NYT Editorial: A Bishop's Words
In the end it was not the power of repentance or compassion that compelled the Roman Catholic Diocese of Bridgeport, Conn., to release more than 12,000 pages of documents relating to lawsuits alleging decades of sexual abuse of children by its priests.
It was a court order. The diocese had spent seven years fighting a lawsuit brought by The New York Times and three other newspapers to unseal the records in 23 lawsuits involving accusations against seven priests. The diocese, which settled those cases in 2002, was ready to battle all the way to the United States Supreme Court to keep the archive secret. It lost in October, when the justices declined to hear its appeal.
Much about those cases was known, and the documents do not greatly revise our knowledge about the scandal that engulfed the entire church after erupting in Boston in 2002. The accounts of priests preying on children, being moved among parishes and shielded by their bishops while their accusers were ignored or bullied into silence, are a familiar, awful story.

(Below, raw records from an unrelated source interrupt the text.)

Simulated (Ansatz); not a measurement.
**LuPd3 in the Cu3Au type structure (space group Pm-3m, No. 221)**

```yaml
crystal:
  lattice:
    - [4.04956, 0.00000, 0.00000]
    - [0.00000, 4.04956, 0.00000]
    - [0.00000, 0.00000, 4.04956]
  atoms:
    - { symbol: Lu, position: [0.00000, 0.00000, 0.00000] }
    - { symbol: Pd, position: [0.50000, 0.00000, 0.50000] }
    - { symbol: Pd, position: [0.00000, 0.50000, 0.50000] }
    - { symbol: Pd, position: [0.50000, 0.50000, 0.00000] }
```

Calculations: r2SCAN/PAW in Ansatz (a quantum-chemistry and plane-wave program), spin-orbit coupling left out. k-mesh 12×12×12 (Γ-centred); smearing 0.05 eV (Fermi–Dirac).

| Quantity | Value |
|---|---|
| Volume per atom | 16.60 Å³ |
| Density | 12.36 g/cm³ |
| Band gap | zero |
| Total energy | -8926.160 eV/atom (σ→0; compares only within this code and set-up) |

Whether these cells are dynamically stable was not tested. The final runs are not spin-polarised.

But still it is hard not to feel a chill reading the testimony from two depositions given in 1997 and 1999 by Edward Egan, who was then bishop of Bridgeport and later named a cardinal and archbishop of New York. As he skirmishes with lawyers, he betrays a distressing tendency to disbelieve accusers and to shuck off blame.
He responds to accounts of abuse not with shame but skepticism, and exhibits the keen instinct for fraternal self-protection that reliably put shepherds ahead of the traumatized flock. ..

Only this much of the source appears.